Most recently, under the administration of President Michel Temer, the Brazilian government has set out several controversial reforms, alongside a series of political corruption scandals, which have led to both increased conflict and social unrest across the country . There has been a small number of land demarcation and titling procedures concluded from May 12, 2016, when he assumed the presidency on an interim basis, and it is notable the fact that members of its government and its allies have tried to revise and even revoke the few procedures signed by former President Dilma Rousseff. The almost complete paralysis of the demarcation of indigenous lands and the titling of quilombola lands demonstrates the strong ties of Michel Temer with agribusiness (CIMI, 2015). Politically, Brazil has a strong presence of congressmen who are also agrarian entrepreneurs, or who are indirectly involved in the Brazilian private sectors with some sort of interest in the outcomes of land and environment regulation.

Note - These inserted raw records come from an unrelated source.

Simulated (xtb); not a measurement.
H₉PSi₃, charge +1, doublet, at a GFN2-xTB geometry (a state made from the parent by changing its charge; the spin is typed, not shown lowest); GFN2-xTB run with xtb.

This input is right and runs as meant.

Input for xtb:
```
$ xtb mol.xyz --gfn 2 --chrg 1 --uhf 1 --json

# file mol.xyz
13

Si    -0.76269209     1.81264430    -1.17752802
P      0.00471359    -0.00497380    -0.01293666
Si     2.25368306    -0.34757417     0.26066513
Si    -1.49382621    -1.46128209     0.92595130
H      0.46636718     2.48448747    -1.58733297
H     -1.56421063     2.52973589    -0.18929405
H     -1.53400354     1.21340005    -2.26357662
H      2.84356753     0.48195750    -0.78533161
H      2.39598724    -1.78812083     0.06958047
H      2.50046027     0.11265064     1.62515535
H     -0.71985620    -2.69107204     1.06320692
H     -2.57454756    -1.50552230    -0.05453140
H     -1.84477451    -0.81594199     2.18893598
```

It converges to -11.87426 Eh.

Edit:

Recent setbacks on indigenous and traditional communities land rights include the controversial timeframe (“marco temporal”), an arbitrary cut-off date for land claims in which indigenous are to have rights only over lands they were physically occupying as of 5 October 1988, the day the most recent federal Constitution, despite the fact that, by then, many indigenous groups had already been forced from their lands . Additionally, a targeted campaign to defund and dismantle Brazil’s national indigenous agency has left the entity barely able to defend Indigenous Peoples’ culture and lands .
Quilombola’s territories are also under threat by an effort to challenge the constitutionality of the Federal Decree (No 4887/03) that stipulates procedures for titling Quilombola territories. The Federal Supreme Court (STF) will decide if there is a future for the more than 16 million Brazilian quilombolas, who are now facing the possibility of losing their lands, their memories and their identity.
Brazil has a long history of discrepancy between their written law and the social reality, but for the past years it has been more evident the policy of deconstructing rights and deterioration of culture, life and means of survival within the territories of traditional and indigenous communities and peoples in recent years is evident, and, according to CIMI (2016), there will be even more severe changes, especially in relation to land demarcations.
Much of what has been achieved so far, in terms of land rights recognition during the recent Brazilian history, is due to increasing social organization of social movements, workers unions, professional bodies, academia, NGOs, progressive politicians, etc., who combined efforts to react to the use and management of land and cities as commodities, as a source of profit for the elites, while most of the population was living in inadequate conditions. In sum, the claims and proposals of the land reform movements were growing ever stronger, including the ideas of social function of land, fair distribution of the burdens and benefits of the urbanization process and the democratic management of land and cities.
The land use trends in Brazil, which are often a reflex of and feedback major inequalities, with strong class, ethnic and gender aspects, are a result of historical asymmetric power relations and resistance, shaping the Brazilian territory.